AG wants utilities' tax cuts passed on to customers
The sweeping GOP corporate tax cut will shave millions off Eversource Energy’s latest rate hike after Attorney General Maura Healey pushed regulators to pass the tax windfall on to customers.
Healey’s office filed a motion in December asking regulators to recalculate rates for 10 power, gas and water companies based on the lower 21 percent corporate tax rate.
Most utilities are allowed to recover what they pay in income taxes from customers. The GOP tax cut passed last month, which lowers the corporate rate from 35 percent, will reap public utilities millions in savings.
“This tax bill is being paid for by the people of Massachusetts, so the money should go back in their pockets,” Healey said in a statement. “Our office filed this action to ensure that these savings go to customers.”
Eversource has proposed lowering its rates for eastern Massachusetts customers by $35 million and rates for customers in Western Mass by $16 million, Healey’s office said.
One of the other companies Healey called to give back its tax savings, Berkshire Gas — which distributes natural gas to thousands of customers in 20 western Massachusetts communities — isn’t on board.

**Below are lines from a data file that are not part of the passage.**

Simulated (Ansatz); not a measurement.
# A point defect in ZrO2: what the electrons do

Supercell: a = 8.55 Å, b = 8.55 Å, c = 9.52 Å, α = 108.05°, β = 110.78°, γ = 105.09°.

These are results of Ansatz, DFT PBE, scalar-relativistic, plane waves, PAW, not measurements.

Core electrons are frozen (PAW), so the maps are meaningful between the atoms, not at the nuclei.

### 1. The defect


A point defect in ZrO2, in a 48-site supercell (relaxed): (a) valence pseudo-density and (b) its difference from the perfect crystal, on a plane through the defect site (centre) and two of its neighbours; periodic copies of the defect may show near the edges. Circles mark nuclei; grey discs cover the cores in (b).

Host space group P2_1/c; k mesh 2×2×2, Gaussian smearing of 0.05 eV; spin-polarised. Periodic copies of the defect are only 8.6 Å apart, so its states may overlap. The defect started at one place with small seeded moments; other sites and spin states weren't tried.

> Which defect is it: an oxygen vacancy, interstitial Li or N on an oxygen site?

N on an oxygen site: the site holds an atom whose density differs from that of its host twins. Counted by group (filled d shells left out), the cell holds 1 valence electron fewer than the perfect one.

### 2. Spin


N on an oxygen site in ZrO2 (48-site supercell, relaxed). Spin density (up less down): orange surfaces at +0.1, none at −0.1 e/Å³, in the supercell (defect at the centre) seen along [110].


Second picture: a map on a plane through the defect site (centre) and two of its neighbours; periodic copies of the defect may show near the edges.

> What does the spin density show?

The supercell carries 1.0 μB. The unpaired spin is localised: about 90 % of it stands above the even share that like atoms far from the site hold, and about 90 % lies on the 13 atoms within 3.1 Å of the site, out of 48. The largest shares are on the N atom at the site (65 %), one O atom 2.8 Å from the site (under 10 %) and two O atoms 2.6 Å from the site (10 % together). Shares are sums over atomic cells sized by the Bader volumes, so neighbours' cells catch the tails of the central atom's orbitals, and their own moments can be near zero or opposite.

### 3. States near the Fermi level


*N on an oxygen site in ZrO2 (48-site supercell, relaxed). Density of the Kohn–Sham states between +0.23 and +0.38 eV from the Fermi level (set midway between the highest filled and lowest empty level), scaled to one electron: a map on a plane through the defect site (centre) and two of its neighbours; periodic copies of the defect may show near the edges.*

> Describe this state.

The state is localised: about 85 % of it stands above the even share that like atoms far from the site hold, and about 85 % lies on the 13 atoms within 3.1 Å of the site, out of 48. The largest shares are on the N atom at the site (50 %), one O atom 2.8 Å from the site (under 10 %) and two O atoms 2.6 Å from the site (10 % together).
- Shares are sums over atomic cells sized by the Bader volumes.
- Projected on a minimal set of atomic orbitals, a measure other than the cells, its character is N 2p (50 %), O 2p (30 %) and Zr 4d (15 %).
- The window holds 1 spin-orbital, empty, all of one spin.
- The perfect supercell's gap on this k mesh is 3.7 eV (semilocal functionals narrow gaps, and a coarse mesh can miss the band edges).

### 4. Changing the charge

The company responded to Healey’s petition for a broad rate review by telling regulators her “selective, proposed adjustment to rates is not needed, could, in fact, be confiscatory and will only be inefficient and costly to administer.”
Instead, Berkshire said regulators should allow gas companies and other utilities to simply operate as usual and take account of the lower corporate tax rate when they next adjust their rates.